Friday, September 30, 2005

Talladega Superspeedway

If you are like me, and spend a lot of quiet quality time reflecting on what to do to improve your life- you might consider tuning in UAW-Ford 500 on Sunday. NASCAR changed my life. If you’ve been looking for an excuse to get in, and get involved- this is one of the half-dozen best races of the season.

To the stupid, untutored fan, the heroes of NASCAR seem to merely driving in circles. But many of those circles are unique- and Talladega is the biggest and meanest and cruelest of them all.

Constructed in the late 1960s, Talladega was then, and is now, the fastest thing going. The single straight is long- and the rest of the track is a giant, graceful curving arc: a tri-oval. The turns are banked steeper than the roof on your house- and tower five stories tall. It is so grand in scale that a regional airport literally sits in the middle. It is so fast, the open wheel series won’t even drive it.

The first time the top series showed up and saw the place- they immediately went on strike, led by Richard Petty, and refused to drive.

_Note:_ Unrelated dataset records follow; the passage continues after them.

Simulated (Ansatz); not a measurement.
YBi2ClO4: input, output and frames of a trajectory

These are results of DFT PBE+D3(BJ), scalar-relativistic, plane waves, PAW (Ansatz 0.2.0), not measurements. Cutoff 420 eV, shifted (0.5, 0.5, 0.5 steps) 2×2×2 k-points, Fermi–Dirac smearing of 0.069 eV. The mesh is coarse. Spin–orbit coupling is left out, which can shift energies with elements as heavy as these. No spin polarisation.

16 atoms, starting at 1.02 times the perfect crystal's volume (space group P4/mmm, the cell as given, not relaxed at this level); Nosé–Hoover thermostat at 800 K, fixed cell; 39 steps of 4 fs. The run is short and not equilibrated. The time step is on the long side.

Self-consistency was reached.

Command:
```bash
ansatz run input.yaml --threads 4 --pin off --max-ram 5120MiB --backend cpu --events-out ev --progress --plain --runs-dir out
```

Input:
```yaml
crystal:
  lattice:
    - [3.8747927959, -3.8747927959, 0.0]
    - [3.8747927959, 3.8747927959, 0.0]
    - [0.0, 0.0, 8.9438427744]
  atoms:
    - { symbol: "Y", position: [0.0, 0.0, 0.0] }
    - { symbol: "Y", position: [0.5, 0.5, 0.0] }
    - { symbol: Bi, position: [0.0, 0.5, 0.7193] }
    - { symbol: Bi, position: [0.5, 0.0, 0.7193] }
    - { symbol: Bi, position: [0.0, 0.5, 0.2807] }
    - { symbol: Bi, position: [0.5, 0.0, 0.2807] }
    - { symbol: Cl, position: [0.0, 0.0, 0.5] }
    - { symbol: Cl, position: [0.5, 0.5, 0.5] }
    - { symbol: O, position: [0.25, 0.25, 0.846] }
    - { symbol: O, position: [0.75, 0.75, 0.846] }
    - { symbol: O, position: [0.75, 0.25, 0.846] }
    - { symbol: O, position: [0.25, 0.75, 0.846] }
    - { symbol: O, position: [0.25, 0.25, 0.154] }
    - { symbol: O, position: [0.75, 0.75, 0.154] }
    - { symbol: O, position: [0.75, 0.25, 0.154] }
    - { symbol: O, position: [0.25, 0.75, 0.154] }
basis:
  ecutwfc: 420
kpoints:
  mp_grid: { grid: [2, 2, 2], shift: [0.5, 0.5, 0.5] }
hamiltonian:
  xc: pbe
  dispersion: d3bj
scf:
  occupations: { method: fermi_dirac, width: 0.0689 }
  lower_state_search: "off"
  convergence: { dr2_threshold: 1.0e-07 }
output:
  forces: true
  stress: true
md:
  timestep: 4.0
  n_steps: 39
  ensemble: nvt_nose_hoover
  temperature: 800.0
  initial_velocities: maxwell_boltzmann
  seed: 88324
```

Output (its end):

Talladega is simply too fast- modern stock cars have simply outgrown it. A stock car, running in excess of 220 mph, is capable of flight- if the air-pressure underneath the car becomes unbalanced. In 1987, Bobby Allison literally did take off- tore off a hundred feet of safety fencing- and almost landed in the main grandstand.

NASCAR addressed this problem- and inadvertently provoked the law of unintended consequences. In order to promote safety, mainly by slowing the cars down, NASCAR introduced the restrictor plate- the greatest thing ever done for the fan. Plates are placed on the carburetor- and the “restricted” air flow serves to sap horsepower and slow the cars down.

It did sure as heck slow cars down. But it created a situation where no one can accelerate (no power) and consequently, no one can separate, break free from the pack. Cars were forced to bunch up together- and to generate more speed and momentary power, ride the draft of the car in front.

It is the most gripping thing, in my opinion, in sports today. A giant pack of cars, traveling 200 mph, literally touching at times, three wide and fifteen deep. It is also insanely un-safe- huge twelve-to-eighteen multi-car crashes dominate just about every race at Talladega.

The drivers hate it- and moan constantly. "Its not racing," Jeff Gordon-types snivel. But it is oddly compelling to watch- and damned entertaining. The last fifteen laps, as these guys go in and out of the traffic, is gripping action.